> Show the data. Declutter. Foster intuition. Know your audience.
\ Otho Mantegazza _ Dataviz for Scientists _ Part 3.2
When you explore your data, your goal should be to produce, quickly, as many graphs as possible, to gain insights.
When you want to communicate results to other, you goal should be to make as few graphs as possible that convey a message to your audience in a clear and informative way.
As a scientist, the most likely scenario would be that you are communicating very complex results to an highly educated and informed audience.
You should use graphs to deliver a message to your audience.

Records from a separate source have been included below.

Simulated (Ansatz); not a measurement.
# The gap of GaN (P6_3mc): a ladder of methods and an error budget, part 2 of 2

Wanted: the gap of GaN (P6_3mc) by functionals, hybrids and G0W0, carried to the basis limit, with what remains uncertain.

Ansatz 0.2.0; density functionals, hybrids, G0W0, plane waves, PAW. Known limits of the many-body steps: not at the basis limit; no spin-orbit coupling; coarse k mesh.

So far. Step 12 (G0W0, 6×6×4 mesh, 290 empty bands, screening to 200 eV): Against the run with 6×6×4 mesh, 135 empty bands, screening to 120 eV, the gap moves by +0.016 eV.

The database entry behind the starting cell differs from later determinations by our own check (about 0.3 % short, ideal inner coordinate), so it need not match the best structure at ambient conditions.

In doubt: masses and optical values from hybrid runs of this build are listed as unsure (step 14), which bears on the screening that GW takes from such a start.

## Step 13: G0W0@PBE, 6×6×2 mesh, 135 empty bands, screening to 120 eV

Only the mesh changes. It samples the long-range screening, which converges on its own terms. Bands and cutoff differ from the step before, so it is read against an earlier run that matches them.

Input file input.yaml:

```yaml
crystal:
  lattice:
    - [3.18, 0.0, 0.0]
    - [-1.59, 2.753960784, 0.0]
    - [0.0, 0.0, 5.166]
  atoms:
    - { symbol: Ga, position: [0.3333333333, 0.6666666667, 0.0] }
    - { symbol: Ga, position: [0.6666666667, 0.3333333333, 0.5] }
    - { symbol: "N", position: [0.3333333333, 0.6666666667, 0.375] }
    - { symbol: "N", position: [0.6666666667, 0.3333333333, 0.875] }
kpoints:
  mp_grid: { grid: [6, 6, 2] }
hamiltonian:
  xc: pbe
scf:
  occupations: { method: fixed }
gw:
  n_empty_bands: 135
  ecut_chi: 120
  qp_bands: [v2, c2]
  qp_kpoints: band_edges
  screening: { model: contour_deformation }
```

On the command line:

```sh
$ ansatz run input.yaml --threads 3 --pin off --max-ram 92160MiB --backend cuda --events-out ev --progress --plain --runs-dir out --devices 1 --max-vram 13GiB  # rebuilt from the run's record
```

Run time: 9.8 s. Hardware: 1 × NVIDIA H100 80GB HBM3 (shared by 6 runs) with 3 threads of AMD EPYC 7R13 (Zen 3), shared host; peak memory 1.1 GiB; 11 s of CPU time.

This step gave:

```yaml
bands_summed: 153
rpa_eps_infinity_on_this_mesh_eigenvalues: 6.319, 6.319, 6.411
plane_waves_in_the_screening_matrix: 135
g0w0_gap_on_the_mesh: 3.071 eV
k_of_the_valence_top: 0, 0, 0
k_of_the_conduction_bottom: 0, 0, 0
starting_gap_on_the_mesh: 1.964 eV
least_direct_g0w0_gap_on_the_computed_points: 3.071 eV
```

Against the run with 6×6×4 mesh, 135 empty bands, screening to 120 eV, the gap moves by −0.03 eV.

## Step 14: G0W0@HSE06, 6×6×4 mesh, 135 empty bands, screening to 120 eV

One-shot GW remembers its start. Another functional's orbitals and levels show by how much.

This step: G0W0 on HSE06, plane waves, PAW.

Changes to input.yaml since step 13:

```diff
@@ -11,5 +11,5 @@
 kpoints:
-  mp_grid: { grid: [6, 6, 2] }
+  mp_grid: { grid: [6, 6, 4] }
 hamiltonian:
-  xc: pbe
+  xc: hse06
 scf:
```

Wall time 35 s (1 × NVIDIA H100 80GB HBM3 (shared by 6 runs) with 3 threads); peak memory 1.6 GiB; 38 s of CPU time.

When you do it, show as many details of the data as you can. In this way you’ll provide precious information to your audience.
If you have to hide your data behind a statistical transformation, use one which is as simple as possible.
# showing mean and
# confidence interval
# is generally accepted,
# but it still hides most
# of the information
penguins %>%
drop_na(sex) %>%
ggplot() +
aes(x = sex,
y = body_mass_g) +
stat_summary(
fun = mean,
geom = 'bar',
colour = 'black',
fill = 'grey80',
size = 1
) +
stat_summary(
fun.data = mean_cl_normal,
geom = 'errorbar',
colour = 'black',
size = 1,
width = .5
) +
scale_y_continuous(
expand = expansion(
mult = c(0, .05)
)
)
# A boxplot shows intuitive and
# robust statistics
# When we switch to this visual
# model, ggplot automatically cuts
# the axis to highlight relative
# comparisons
penguins %>%
drop_na() %>%
ggplot() +
aes(x = sex,
y = body_mass_g) +
geom_boxplot(
colour = 'black',
fill = 'grey80',
size = 1
) +
scale_y_continuous(
expand = expansion(
mult = c(0, .05)
)
)
penguins %>%
drop_na() %>%
ggplot() +
aes(x = sex,
y = body_mass_g,
colour = species,
shape = species) +
geom_jitter(
shape = 1,
size = 3,
stroke = 1
) +
stat_summary(
fun = median,
geom = 'point',
shape = '_',
size = 20,
colour = 'black'
) +
facet_grid(
cols = vars(species)
) +
scale_y_continuous(
expand = expansion(
mult = c(0, .05)
)
)
Show the data is a good mindset to make informative plots.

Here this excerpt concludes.